Narayan v. EGL, Inc., 616 F.3d 895 (2010)
Mohit Narayan and two other drivers for EGL (a global transportation, supply chain management and information services company headquartered in Texas) were California residents who provided services to EGL pursuant to independent contractor agreements that contained a Texas choice-of-law provision. Narayan and the other drivers filed a lawsuit against EGL in California alleging they were in fact employees of EGL who were deprived of overtime wages, reimbursement for business expenses, meal compensation, etc. EGL removed the case to federal court and obtained summary judgment after the district court applied Texas law and concluded plaintiffs were independent contractors and not employees. The district court also concluded the result would be the same under California law.

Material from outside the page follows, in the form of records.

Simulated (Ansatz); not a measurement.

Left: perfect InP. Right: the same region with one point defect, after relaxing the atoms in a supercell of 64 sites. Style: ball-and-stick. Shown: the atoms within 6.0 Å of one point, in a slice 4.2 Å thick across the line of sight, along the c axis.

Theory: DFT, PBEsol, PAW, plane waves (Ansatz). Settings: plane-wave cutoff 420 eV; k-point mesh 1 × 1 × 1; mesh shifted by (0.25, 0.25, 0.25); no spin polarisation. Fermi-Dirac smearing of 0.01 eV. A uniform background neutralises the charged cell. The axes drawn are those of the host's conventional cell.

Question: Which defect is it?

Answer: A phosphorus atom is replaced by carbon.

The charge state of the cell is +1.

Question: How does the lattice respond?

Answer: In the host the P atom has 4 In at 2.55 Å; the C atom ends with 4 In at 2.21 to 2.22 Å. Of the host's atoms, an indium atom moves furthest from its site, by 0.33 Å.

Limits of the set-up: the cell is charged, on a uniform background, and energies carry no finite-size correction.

On appeal, the Ninth Circuit reversed, holding that the lower court had erred in failing to apply the multi-faceted California test for determining whether an employment relationship existed between the drivers and EGL. Compare Murray v. Principal Fin. Group, Inc., 2010 WL 2902512 (9th Cir. 2010) (insurance agents are independent contractors and not employees and thus may not sue for sex discrimination under Title VII); Garcia v. W&W Cmty. Dev., Inc., 186 Cal. App. 4th 1038 (2010) (foster family agency is not vicariously liable for foster parent’s conduct because the latter is an independent contractor and not an employee of the former); United States v. Graf, 610 F.3d 1148 (9th Cir. 2010) (independent consultant was a “functional employee” of company who did not hold a personal attorney-client privilege with respect to his communications with company’s attorneys).